* [PATCH 0/2] xfs: fix eof zeroing i_size race
@ 2015-09-28 18:37 Brian Foster
2015-09-28 18:38 ` [PATCH 1/2] xfs: always drain dio before extending aio write submission Brian Foster
2015-09-28 18:38 ` [PATCH 2/2] xfs: add an xfs_zero_eof() tracepoint Brian Foster
0 siblings, 2 replies; 4+ messages in thread
From: Brian Foster @ 2015-09-28 18:37 UTC (permalink / raw)
To: xfs
Hi all,
This addresses an EOF zeroing race that's been reproduced by a somewhat
obscure virtual machine workload on qcow2 vdisks with an increasing
i_size. Patch 1 contains the fix and patch 2 just adds a tracepoint that
helped identify the problem. Thoughts, reviews, flames appreciated.
Brian
Brian Foster (2):
xfs: always drain dio before extending aio write submission
xfs: add an xfs_zero_eof() tracepoint
fs/xfs/xfs_file.c | 17 +++++++++++------
fs/xfs/xfs_trace.h | 1 +
2 files changed, 12 insertions(+), 6 deletions(-)
--
2.1.0
_______________________________________________
xfs mailing list
xfs@oss.sgi.com
http://oss.sgi.com/mailman/listinfo/xfs
^ permalink raw reply [flat|nested] 4+ messages in thread
* [PATCH 1/2] xfs: always drain dio before extending aio write submission
2015-09-28 18:37 [PATCH 0/2] xfs: fix eof zeroing i_size race Brian Foster
@ 2015-09-28 18:38 ` Brian Foster
2015-09-29 22:25 ` Eric Sandeen
2015-09-28 18:38 ` [PATCH 2/2] xfs: add an xfs_zero_eof() tracepoint Brian Foster
1 sibling, 1 reply; 4+ messages in thread
From: Brian Foster @ 2015-09-28 18:38 UTC (permalink / raw)
To: xfs
XFS supports and typically allows concurrent asynchronous direct I/O
submission to a single file. One exception to the rule is that file
extending dio writes that start beyond the current EOF (e.g.,
potentially create a hole at EOF) require exclusive I/O access to the
file. This is because such writes must zero any pre-existing blocks
beyond EOF that are exposed by virtue of now residing within EOF as a
result of the write about to be submitted.

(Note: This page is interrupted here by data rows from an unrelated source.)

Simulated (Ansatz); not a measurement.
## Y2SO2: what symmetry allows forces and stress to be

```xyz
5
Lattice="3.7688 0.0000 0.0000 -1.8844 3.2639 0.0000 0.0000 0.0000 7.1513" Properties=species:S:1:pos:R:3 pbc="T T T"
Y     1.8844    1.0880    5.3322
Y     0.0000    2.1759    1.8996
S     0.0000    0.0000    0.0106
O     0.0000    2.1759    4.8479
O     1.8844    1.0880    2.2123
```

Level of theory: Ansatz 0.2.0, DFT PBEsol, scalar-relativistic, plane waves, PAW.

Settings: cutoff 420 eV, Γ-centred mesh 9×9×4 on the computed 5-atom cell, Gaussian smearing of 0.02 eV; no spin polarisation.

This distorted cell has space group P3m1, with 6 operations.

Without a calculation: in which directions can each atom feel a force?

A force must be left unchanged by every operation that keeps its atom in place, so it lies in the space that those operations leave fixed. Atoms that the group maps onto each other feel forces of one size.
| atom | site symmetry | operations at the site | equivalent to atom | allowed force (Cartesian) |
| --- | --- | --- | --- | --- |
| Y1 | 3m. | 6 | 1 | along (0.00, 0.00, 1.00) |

Before EOF zeroing can occur, the current file i_size must be stabilized
to avoid data corruption. In this scenario, XFS upgrades the iolock to
exclude any further I/O submission, waits on in-flight I/O to complete
to ensure i_size is up to date (i_size is updated on dio write
completion) and restarts the various checks against the state of the
file. The problem is that this protection sequence is triggered only
when the iolock is currently held shared. While this is true for async
dio in most cases, the caller may upgrade the lock in advance based on
arbitrary circumstances with respect to EOF zeroing. For example, the
iolock is always acquired exclusively if the start offset is not block
aligned. This means that even though the iolock is already held
exclusive for such I/Os, pending I/O is not drained and thus EOF zeroing
can occur based on an unstable i_size.
This problem has been reproduced as guest data corruption in virtual
machines with file-backed qcow2 virtual disks hosted on an XFS
filesystem. The virtual disks must be configured with aio=native mode
and the must not be truncated out to the maximum file size (as some virt
managers will do).
Update xfs_file_aio_write_checks() to unconditionally drain in-flight
dio before EOF zeroing can occur. Rather than trigger the wait based on
iolock state, use a new flag and upgrade the iolock when necessary. Note
that this results in a full restart of the inode checks even when the
iolock was already held exclusive when technically it is only required
to recheck i_size. This should be a rare enough occurrence that it is
preferable to keep the code simple rather than create an alternate
restart jump target.
Signed-off-by: Brian Foster <bfoster@redhat.com>
---
fs/xfs/xfs_file.c | 15 +++++++++------
1 file changed, 9 insertions(+), 6 deletions(-)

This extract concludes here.